Anyway, we decided against Lion King 3D and opted to check out The Help. Several of us had heard good things about it from others who had paid full-price for their viewing, so we thought we'd give it a go. I have to say, we were not disappointed.
In a similar fashion to the latest Nancy Drew movie, the costumes were impeccable. Absolutely a feast for the eyes. The contrast of the maid uniforms of 'the help' and the over the top frou-frou of the southern women of the sixties was striking. What was interestingly missing, however, was a soundtrack of much note. I noticed the music only a couple of times, and when I did I was surprised at it's inclusion. That didn't diminish the feel of the movie, however; I was mesmerized from the opening scene to the last. In fact, we all were just glued to our chairs when the end credits started to roll; for myself, I was definitely lost in contemplative thought concerning the subject matter.

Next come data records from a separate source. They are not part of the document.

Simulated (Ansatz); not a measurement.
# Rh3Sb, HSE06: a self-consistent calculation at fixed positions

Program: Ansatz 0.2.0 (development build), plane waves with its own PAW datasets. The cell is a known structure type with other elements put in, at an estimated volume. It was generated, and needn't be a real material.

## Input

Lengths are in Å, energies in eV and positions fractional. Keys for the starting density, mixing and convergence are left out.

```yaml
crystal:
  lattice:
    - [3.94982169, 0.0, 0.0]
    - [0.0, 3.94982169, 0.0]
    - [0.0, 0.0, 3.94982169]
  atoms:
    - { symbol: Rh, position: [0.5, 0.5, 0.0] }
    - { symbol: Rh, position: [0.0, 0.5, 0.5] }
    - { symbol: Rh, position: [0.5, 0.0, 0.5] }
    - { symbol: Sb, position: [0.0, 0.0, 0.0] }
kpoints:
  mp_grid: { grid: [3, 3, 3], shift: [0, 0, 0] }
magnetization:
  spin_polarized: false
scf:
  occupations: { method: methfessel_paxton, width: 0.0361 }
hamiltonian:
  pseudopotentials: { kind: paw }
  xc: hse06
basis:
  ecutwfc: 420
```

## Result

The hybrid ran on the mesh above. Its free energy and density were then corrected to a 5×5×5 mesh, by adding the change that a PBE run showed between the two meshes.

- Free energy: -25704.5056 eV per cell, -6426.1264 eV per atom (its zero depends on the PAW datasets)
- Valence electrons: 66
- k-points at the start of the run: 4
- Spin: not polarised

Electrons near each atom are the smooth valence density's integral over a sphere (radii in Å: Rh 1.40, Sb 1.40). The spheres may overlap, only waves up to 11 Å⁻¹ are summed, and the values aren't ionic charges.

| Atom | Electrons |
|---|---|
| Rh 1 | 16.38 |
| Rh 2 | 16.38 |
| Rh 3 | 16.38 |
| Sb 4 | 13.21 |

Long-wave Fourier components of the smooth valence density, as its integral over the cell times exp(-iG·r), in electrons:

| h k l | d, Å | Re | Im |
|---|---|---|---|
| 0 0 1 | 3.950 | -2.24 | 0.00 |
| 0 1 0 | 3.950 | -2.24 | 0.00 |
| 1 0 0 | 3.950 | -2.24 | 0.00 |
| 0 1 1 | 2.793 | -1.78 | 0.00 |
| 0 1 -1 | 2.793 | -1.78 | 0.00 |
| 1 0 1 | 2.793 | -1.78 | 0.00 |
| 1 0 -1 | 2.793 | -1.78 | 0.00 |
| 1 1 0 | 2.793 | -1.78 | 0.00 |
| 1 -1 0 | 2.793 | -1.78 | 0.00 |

The movie deals with the racist attitudes that prevailed in that time period in upper-class Jackson, Mississippi. For this Pacific Northwest girl, it rubs me raw to see injustice due to skin color, so just watching this stirred a fair amount of anger. However, the subject was handled with a good balance of reality of the situation and clever get-even to make it pretty enjoyable and entertaining. The narrative moved along smoothly and at a good pace, incorporating characters that were both easy to relate to and likeable. The one character that you were supposed to not like so much was perfect in her role; Hilly (played by Bryce Dallas Howard) was easy to detest for her bad behavior heavily disguised as southern belle (and a stunningly beautiful southern belle, at that).
The main character, Skeeter, is the youngest of a genteel southern family who employed maid help. Skeeter was raised by a sweet, black maid (Constantine) played by Cicily Tyson. An aspiring writer, Skeeter witnesses the injustice done to the black help by their white employers in her own hometown, and chooses to work at writing and publishing their stories. Emma Stone plays Skeeter, and it was a pure joy to watch her in this role.
|Emma Stone as Skeeter|
The bottom line:
If you have a soft-spot for the south as much as I do, you will definitely enjoy this movie. The subject matter is serious but handled well, while maintaining a lighter feel. Expect to contemplate the cultural relations between blacks and whites upon your leaving the theater, though, as I'm sure the imagery will not leave you anytime soon.
post-script: After writing and publishing this post, I took the opportunity to ask my southern husband if his family, or anyone he knew, had black help when he was growing up. I got the feeling he didn't want to talk about it much, but said that they had help while they lived in Alabama for a time (which must have been in the sixties sometime). The first time I visited his family after we were married in '92, his grandmother (Miss Tee, who was in her late seventies at the time) had maid help, as well. When Miss Tee referred to her in a possessive (and what I considered a very derogatory) way, she just blinked at me in total ignorance; she couldn't understand my indignation at the use of such language towards a black woman. Such a difference in culture...simply amazing.